Preparations for peacetime

Preparations for peacetime

In many parts of New Zealand during 1944, the MWEO held meetings to promote further flax-roots action on Maori issues, with long-term improvement in Maori governance in mind. At four conferences hosted that year by the Maori MPs, support for continuance of the organisation after the war was overwhelming. Such enthusiasm was not confined to Maori or non-official channels. Rehabilitation authorities were among those anxious to continue using the services of the Maori committees. page 204At the Labour Party conference in 1944, delegates adopted post-war socio-economic reconstruction proposals which included a role for such an organisation. The remaining proponents of a Maori Councils-style replacement had once again to defer the matter – in the event, permanently.

That year Tirikatene chaired a working party centred on Maori MPs which further developed the proposal for a co-ordinating ministry to be in overall charge of Maori welfare, broadly defined. Paikea had argued, just before his death, that statutory embedding of a permanent MWEO-type structure would lead to enthusiastic Maori sharing of the burden of administering their own affairs. Although there was a danger of state appropriation of Maori energies, this would be counteracted by vigilance and flax-roots energy. In any case, a limited degree of government intervention would be offset by autonomist, and other, benefits to Maori. While such ideas influenced drafts of 'Maori Social and Economic Reconstruction' legislation being shepherded by Tirikatene through the working party, the members were conscious of the need to avoid giving too much ammunition to their powerful opponents in the political and bureaucratic establishment. They therefore proposed, for example, that while the MWEO-style committees would 'retain their degree of autonomy' under a new ministry's umbrella, they should be brought 'within public service requirements'. Blueprints for the ministry were cautious.

At a 'Maori summit conference' chaired by Labour Party President Jim Roberts at Wellington's Ngati Poneke Hall on 18–20 October 1944, it was clear that the Maori MPs' concessions were insufficient to deflect widespread opposition to the legislative proposals within state circles. Fear of officially franchised committees 'running rampant' or intruding on bureaucratic patches was openly voiced. Native Department officials, in particular, at a time when their inefficiencies in farming, housing and rehabilitation were being widely criticised, were worried about their future if any kind of new ministry was established alongside them. Other officials and political advisers, while not necessarily opposing a welfare ministry to complement (or even replace) the existing department, had joined in the opposition on various grounds (including ethnocentrism page 205and racism), concerned to counter any Maori future that enhanced state recognition of rangatiratanga.

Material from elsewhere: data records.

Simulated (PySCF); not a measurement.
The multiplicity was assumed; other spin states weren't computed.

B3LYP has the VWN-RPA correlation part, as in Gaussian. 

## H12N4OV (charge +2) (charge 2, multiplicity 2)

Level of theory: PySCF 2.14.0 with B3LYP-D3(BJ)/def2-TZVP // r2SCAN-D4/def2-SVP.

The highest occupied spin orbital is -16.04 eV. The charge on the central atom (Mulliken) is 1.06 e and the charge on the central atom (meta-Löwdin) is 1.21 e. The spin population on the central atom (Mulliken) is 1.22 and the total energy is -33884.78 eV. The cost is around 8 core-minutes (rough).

The Prime Minister's opening address to the summit conference attempted to reconcile the two broad strands of opinion, those for and against continuation of MWEO-style autonomy. But the sheer amount of distrust within the state and the party at the ability of Maori to control their own affairs had strengthened his initial caution about the extent of the powers that should be entrusted to Maori organisations. His thrust was, therefore, to contain rather than mandate rangatiratanga. The committees of the Maori collective wartime endeavour should certainly be extended into the peacetime world, he declared, but the Native Department was the only appropriate medium for regulating the ongoing relationship between state and Maori. Any committee system would have to operate under its auspices and in accordance with its rules.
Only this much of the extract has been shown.